News / Opinion / Editorials

In Our View: Raise Skills, not Base Pay

Minimum-wage workers' concerns valid, but hike to $12 could cost them jobs

The Columbian
Published: February 1, 2015, 4:00pm

As the state Legislature ponders once again one of the hot potatoes of American politics — the minimum wage — a simple truth of economics bears repeating: If you would like to increase your earning power, improve your skills.

This is particularly sound advice for those who make minimum wage. While marching in the streets or shouting from the rooftops that you deserve $15 an hour or some other arbitrary level of payment might attract attention, the more effective method for increasing wages is to develop some skills. Be it through education or experience or natural talent, having the kind of ability that employers are looking for — and are willing to pay for — will result in a better life for you and your family.
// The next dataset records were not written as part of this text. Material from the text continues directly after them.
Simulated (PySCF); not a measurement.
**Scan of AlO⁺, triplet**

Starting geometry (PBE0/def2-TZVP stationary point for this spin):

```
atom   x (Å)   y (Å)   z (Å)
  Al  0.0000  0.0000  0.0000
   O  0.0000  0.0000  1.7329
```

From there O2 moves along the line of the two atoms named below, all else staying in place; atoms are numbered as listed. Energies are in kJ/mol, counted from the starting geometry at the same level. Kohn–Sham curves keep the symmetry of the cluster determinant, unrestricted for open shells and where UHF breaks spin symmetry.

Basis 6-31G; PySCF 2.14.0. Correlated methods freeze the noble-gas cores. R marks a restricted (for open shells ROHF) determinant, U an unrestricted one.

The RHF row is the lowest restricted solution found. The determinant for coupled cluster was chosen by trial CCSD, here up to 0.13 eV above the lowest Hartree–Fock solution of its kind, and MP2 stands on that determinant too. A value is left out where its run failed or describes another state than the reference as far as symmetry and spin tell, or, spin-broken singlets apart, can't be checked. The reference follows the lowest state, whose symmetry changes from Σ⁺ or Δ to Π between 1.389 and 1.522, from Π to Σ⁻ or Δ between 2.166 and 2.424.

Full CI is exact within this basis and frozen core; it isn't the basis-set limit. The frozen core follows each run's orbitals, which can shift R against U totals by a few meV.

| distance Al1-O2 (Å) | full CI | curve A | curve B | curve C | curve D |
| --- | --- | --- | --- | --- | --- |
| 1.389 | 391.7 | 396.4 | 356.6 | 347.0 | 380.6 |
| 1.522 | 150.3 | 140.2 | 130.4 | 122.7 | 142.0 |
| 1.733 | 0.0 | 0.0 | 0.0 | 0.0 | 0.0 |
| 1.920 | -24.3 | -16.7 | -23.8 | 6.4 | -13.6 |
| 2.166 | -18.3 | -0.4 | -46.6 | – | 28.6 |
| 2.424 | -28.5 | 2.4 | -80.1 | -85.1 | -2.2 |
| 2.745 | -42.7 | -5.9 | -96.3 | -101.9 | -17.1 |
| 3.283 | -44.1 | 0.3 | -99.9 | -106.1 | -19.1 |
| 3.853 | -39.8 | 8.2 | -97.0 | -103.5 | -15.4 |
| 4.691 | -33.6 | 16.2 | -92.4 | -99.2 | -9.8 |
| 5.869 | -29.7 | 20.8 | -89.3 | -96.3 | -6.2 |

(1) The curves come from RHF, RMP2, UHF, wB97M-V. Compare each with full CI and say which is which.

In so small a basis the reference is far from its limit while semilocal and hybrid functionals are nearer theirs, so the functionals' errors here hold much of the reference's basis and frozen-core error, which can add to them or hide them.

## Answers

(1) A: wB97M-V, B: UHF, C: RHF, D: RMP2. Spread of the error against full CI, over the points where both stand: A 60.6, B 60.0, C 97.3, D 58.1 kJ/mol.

We can empathize with those who earn minimum wage. In Washington, that is set at $9.47 an hour this year — a number dictated by Initiative 688, which was passed by voters in 1998 and established an annual cost-of-living increase for minimum pay. It can be difficult to make ends meet on that kind of salary, although the living-wage calculator from the Massachusetts Institute of Technology suggests that, as of March 2014, the living wage for a single adult in Clark County is $8.62 an hour. To be fair, that calculation assumes full-time employment, which often is not the case for those making minimum wage.

In addition, we can empathize even with those who are making slightly more than the minimum. As a study by the Harvard Business School determined last year, the typical CEO in the United States makes 350 times as much as the average worker. And in September of last year, The Washington Post wrote, “An analysis from last year estimated that it takes the typical worker at both McDonald’s and Starbucks more than six months to earn what each company’s CEO makes in a single hour.”

Income inequality is a valid concern in this country, and many see an increase to the minimum wage as one method for addressing it. Lawmakers in Olympia are considering a bill that would increase the state’s minimum wage to $12 an hour over the next four years, calling for a 50-cent increase each Jan. 1.

Any discussion of the minimum wage is certain to unleash strident opinions on both sides. The city of SeaTac last year implemented a minimum of $15 an hour for some service workers. Seattle followed suit by approving a gradual increase to bring that city’s minimum to the same level over the next four years. In September, columnist Dana Milbank of The Washington Post wrote, “SeaTac did it all at once. And, though there’s nothing definitive, this much is clear: The sky did not fall.” Milbank also quoted labor official David Rolf as saying, “SeaTac is proving trickle-down economics wrong, because when workers prosper, so do communities and businesses.”

Yet there is a fine line between helping workers prosper and helping the businesses that employ them to prosper. The two ideas are not mutually exclusive, but they require some balance. As The Columbian has written editorially, “If forced, through legislation rather than market forces, to increase pay for unskilled workers, business owners are going to reduce their number of unskilled workers. They won’t reduce pay for their valuable employees; they won’t reduce profits; they won’t cut other expenses. No, they’ll eliminate the positions that are the most expendable.”

Which brings us back to our original premise: If workers wish to increase their pay, they should improve their skills.